What does it take to make it go right as an artist? It takes using every opportunity to achieve your goals, no matter what, no matter how many extra hours you have to put in, no matter what obstacles are thrown in your way.
My goal was to earn my living as an artist. I’ve done that two ways. I spent 15 years doing weekend art shows traveling from city to city. After I no longer traveled, I have made a living selling my art through galleries, or any sort of retail outlet that will sell them.
If you want to make your goals as an artist you will have to attract attention to yourself and your art. People who think “shy” is a commendable virtue are not successful artists. Attracting attention online is a good thing, but only a minor part of what you need to do to be a successful artist.
You will have to make some choices when you are selling your art to the public that might constrain your artistic impulses. In other words, you have to paint what the public likes in order to get them to buy it. Different people like different kinds of art (thank heavens!) but there may come a time when you will have to choose creating saleable art over a creative idea you just have to try. You can come back to your new idea, but if you want to eat next week you will do that commission of someone’s pet Yorkie. Or whatever it is you paint, sculpt, create.
My brother did weekend art shows for more than 20 years. He raised a family. He quit when the price of gas and travel skyrocketed and promoters got greedy charging huge booth fees. He promoted himself, made arrangements and set himself up in a kiosk in the Exchange of a Military Base and he paints portraits from photographs people bring to him. In between he paints what he wants. But he sure has become a good portrait painter!
I recently saw a niche where people who could not afford my large original paintings, yet loved my work, ought to be able to have their own piece of art. So I started painting miniatures and selling them framed for $30. I’ve sold almost a hundred of them in a month. They add up. I paint the same things I paint in my larger paintings; new people think they are cute, former patrons like to buy them as gifts, galleries sell them to people who want an original but cannot afford my big paintings. And one gallery refused them, even though I told them the little paintings were selling like hotcakes.
Let me end with a few words about refusals and rejections. I’ve gotten 100’s of them from art contests, from art fairs and from galleries. Never spend a second worrying about rejections. Move on to the next thing. I used to take my rejection letters and put them in the blender with some water and coffee, and blend them all up and press them flat into little squares. Let them dry and voila! Handmade paper price tags for your work.

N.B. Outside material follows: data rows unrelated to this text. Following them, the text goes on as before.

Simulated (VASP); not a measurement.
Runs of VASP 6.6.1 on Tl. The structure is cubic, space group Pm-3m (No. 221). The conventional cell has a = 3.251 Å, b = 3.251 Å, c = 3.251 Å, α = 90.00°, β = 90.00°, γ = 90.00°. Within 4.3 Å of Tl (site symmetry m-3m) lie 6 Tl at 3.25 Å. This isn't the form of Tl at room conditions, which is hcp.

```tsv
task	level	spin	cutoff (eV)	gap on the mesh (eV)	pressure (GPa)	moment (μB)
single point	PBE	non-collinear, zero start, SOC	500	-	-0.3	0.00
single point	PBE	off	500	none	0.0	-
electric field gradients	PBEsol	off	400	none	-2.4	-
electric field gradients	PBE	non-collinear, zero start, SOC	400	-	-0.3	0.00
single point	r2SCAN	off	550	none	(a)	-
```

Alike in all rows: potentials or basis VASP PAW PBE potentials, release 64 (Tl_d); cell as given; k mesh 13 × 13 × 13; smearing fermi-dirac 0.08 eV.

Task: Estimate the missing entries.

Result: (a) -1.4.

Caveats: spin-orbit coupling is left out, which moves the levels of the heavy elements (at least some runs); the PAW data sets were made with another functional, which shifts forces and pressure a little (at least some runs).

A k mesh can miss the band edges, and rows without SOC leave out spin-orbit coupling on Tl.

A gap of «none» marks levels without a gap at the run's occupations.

Rejection is just somebody’s opinion. Persist until you find people who like you work as much as you do, or more. As an example, this year, on the same day, I entered two art contests and shows out of state. One show rejected my work. The other show accepted both paintings I had entered. Not only that, but they sold both paintings and I won first place.
That’s my advice. If you’re “shy,” get over it. Then find some places to sell art and PERSIST!